How do we support EAL learners in the classroom?
In the English language classroom itself, there's a key focus on developing the four language skills of reading, writing, speaking and listening. There's also a focus on developing their vocabulary and grammatical accuracy. We place emphasis on collaboration between teaching staff to ensure project-based tasks are aligned across the curriculum. With that, the English language department is fully prepared to support learners in their mainstream subjects as well.

Teachers can utilize different strategies during lessons:
Incorporate visuals- pictures, images, diagrams, or even gifs and memes. They can be universally understood and their meaning is not impeded by a language barrier.
Simplified language- use simple and short sentences especially when giving instructions. It can be displayed in text on powerpoint slides

What influences that duration of the programme?
It depends on the student’s learning abilities and foundation. The most significant factor is their language level upon admission to the school. Potential EAL students are given an English language assessment to determine their current level of English. All our assessments are conducted in line with the Common European Framework of Reference for Languages (CAFR). An internationally recognized standard framework for measuring language ability. It is a six-point scale from grades A1 to C2. An A1 learner will be a complete beginner, whereas a C2 learner would have already mastered the language. Majority of our learners are either A2 or B1, which would be elementary to intermediate. We frequently assess our students to measure their progress. Students usually graduate from the program once they get to a B2 level, which would be upper-intermediate. This is the recommended level required for students to take IGCSE examinations examinations in year 11.

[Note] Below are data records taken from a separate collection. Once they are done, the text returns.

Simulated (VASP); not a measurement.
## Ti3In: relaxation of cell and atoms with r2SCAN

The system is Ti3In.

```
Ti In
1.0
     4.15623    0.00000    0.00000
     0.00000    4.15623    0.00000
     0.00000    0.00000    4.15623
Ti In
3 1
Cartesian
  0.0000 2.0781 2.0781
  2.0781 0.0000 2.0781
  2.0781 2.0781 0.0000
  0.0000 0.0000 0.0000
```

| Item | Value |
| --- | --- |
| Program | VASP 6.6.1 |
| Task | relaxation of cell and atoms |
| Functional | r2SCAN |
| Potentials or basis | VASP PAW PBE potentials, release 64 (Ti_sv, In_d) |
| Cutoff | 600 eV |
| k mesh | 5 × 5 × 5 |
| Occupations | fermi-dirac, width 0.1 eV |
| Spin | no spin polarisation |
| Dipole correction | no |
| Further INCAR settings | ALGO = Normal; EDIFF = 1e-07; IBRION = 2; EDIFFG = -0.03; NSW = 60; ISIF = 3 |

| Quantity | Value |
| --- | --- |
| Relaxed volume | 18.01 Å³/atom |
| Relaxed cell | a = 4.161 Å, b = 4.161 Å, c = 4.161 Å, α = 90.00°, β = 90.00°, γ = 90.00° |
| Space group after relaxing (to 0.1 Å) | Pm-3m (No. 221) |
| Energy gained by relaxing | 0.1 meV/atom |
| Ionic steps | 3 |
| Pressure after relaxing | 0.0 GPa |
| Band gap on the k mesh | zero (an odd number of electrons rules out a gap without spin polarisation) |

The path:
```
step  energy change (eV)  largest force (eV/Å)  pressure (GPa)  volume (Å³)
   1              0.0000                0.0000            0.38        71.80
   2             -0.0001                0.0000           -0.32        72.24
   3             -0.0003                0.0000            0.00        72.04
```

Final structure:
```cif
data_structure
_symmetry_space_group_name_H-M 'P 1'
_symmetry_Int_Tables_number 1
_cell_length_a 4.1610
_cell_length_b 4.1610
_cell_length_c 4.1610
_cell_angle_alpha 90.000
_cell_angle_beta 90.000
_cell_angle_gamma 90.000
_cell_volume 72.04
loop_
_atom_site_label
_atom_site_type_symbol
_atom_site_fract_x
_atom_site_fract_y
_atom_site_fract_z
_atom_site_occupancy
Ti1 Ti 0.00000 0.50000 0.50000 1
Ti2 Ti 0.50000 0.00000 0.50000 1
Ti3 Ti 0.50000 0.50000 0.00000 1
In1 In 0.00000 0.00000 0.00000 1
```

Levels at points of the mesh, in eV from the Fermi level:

How can we support educators who are teaching EAL students?
The collaboration between the entire staff is essential, you need to ensure that the content is aligned, where language teachers are aware of what's being taught in each of their subjects so that they can provide the right support. Teachers can also draw on students' peer support during their lessons. It is ideal pairing or grouping EAL students with supportive students who can be their language role model or guidance. This collaboration is useful, especially when they share the same first language. It is crucial for developing language and facilitating friendships that might foster language development.
Thankfully, there are many resources online that can provide assistance:

We hope this article is helpful to many parents who struggle with their child mastering the English language. It is not the most straightforward language to learn because it consists of many combinations, rules and pronunciations. Hence, it can be a challenge to teach, read, and write the language itself, putting students at a disadvantage in school. We want to ensure that students can overcome these struggles and reach their fullest potential through proper guidance and practice.